LA City Council votes to rename street Vin Scully Avenue

- A street leading to Dodger Stadium will be named after the team's longtime play-by-play announcer Vin Scully, who plans to retire after 67 seasons with the Dodgers.   

The council voted 12-0 to begin the process for renaming Elysian Park Avenue between Sunset Boulevard and Stadium Way as "Vin Scully Avenue.''

"Now we're going to say, 'Hey, go up Sunset and make a right on Scully Avenue' -- that's going to be the new directions to get to Dodger Stadium,'' said Councilman Gil Cedillo, who proposed the street name change.

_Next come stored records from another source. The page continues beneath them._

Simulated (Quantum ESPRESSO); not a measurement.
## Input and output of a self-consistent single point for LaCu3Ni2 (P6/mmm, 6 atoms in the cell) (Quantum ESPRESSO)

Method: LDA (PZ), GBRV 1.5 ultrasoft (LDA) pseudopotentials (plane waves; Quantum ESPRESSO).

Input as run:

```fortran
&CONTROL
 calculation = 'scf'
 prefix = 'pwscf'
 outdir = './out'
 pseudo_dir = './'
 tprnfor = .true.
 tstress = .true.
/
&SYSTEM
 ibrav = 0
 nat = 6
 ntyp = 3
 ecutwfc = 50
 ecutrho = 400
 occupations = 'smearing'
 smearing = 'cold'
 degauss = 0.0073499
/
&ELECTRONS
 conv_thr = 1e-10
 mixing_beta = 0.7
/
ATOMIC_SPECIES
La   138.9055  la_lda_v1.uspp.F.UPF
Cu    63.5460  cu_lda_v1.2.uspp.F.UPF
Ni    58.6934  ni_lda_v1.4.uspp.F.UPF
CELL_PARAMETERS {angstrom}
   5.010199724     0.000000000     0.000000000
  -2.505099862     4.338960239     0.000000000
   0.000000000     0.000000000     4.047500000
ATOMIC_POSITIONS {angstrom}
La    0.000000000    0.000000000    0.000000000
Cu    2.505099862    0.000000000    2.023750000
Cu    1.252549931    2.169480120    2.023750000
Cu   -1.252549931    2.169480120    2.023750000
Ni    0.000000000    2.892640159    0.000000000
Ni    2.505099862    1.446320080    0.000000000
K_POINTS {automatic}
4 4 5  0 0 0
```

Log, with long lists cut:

Cedillo called Scully "the voice and symbol of baseball, not just for the Dodgers but the entire nation.''

"I remember growing up in the city, and I couldn't always afford to go to the games,'' Cedillo said. "We had a little radio, as all young boys and girls did in that time period. While you may not have been able to afford the games, you could turn on the radio, and with that you can see the Dodgers, each and every pitch, each and every play ... just amazing storytelling that was unparalleled.''   

Councilman Paul Krekorian said the recognition "is a few decades overdue.''

"I'm so glad Mr. Scully has finally consented to our doing this,'' he said. "He's a man of great humility who has resisted this kind of recognition, but it's so important that we do so.''

Dodger manager Dave Roberts told the council that "on behalf of the players, the organization, we're deeply honored, as Vin has called many great monumental moments'' in Dodger history.

Former Dodger stars Orel Hershiser, Maury Wills and others were on hand for the vote, as were several active players.

The visit by the Dodger contingent to City Hall is part of their week of service tour in the Los Angeles area, dubbed by the team as the "Dodgers Love L.A. Tour.''

The Dodger team tweeted a statement from Scully, who said he was "overwhelmed'' by the decision to rename a street after him.

"I was raised on the streets of New York and to have a street named after me in Los Angeles is almost too much to comprehend,'' he said.

"A path to Dodger Stadium is a pathway to my heart. For 55 years, it has been an honor to walk that road to one of the greatest entertainment centers in the world, a place that has brought so much joy to all of us. I
thank God for this great honor,'' he said.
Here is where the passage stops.